First appointed to the post around 530 BC by Cyrus the Great, Oroetes had ruled his satrapy (near present-day Izmir in western Turkey) for decades, through the reigns not only of Cyrus but of his successors, Cambyses II and then Darius I. The last transition had been particularly turbulent, and during it Oroetes grew increasingly independent of the empire's capital in faraway Susa, in what is now southern Iran.
With this independence came increasingly erratic behavior. When Mitrobates, the governor of a neighboring province, taunted him for not dealing decisively with Polycrates, the Greek tyrant of Samos, Oroetes first killed Polycrates, then the complaining governor, and finally the governor's son. Later, Oroetes' apparent neutrality in the revolt of the Greek Ionians against the empire further displeased Darius. The last straw came when the satrap began murdering the king's couriers when their messages displeased him. Not for Darius the subtlety of "Who will rid me of this troublesome priest?" Oroetes "has made away with Mitrobates and his son, and now he kills my messengers whom I send to summon him," Herodotus records Darius as saying. "This is a defiance of authority which is not to be tolerated. Before he can do us further harm he must be stopped — and the way to stop him is by death."
Dealing with the irritating graybeard, however, would prove problematic. The widespread revolts during and following Darius's accession had sapped the imperial army of its vigor. Moreover, Sardis lay 1,500 miles of mountainous terrain northwest of Susa — a formidable distance even today, let alone 2,500 years ago, in spite of the road built by Darius. In addition, Oroetes commanded a thousand crack Persian troops. Nonetheless, each of Darius's courtiers clamored so loudly for command of this seemingly suicidal mission that the king resolved the matter by lot. The "winner," Bagaeus, realized that brains would have to succeed where brawn could not. He had the royal scribes prepare several papyrus scrolls on various subjects, closed them with the king's seal, and set off for Sardis.
When he arrived, he handed the scrolls to Oroetes' scribe in a carefully choreographed order. The first few scrolls pertained to innocuous topics, but when Bagaeus observed the respectful hearing given those first missives by the satrap's guards, he gathered up his courage and handed the scribe a scroll instructing the guards to refuse further service to Oroetes. Upon hearing this imperial command, they threw their spears down at Bagaeus's feet. The final scroll read: "King Darius commands the Persians in Sardis to kill Oroetes." Problem solved.
In all likelihood, Darius, Bagaeus, and Oroetes could not read or write fluently, if at all — certainly Oroetes could not, since had he been literate he would have read the scrolls himself, interpreted them more favorably, and survived. In fact, the only truly literate participants in the tale likely were the scribes at either end of this 1,500-mile information chain. Such was the magic and power of the written word that Herodotus, who was not shy about expressing his skepticism of many of the tales he related in The Histories, took this particular one at face value.

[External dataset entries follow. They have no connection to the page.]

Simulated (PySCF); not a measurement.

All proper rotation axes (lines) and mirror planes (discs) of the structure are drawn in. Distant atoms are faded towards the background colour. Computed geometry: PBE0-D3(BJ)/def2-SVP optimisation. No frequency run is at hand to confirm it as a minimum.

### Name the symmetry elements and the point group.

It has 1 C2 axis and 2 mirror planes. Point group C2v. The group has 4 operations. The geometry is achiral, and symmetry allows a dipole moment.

Archaeologists and paleographers pinpoint the birth of that magic and power to a small area in southern Mesopotamia about five millennia ago. Their discoveries make one paramount fact nearly certain: the first writing arose not from the desire to record history or produce literature, but rather to measure grain, count livestock, and organize and control the labor of the human animal. Accounting, not prose, invented writing.
About a hundred thousand years ago, probably in northeast Africa, humans rapidly evolved the repertoire of behaviors that define our species. These included the desire to cooperate, the ability to conceive abstractions of the physical world, and, critically, the first major communications technology: language. The second major communications technology, writing, is simply the recording of those abstractions.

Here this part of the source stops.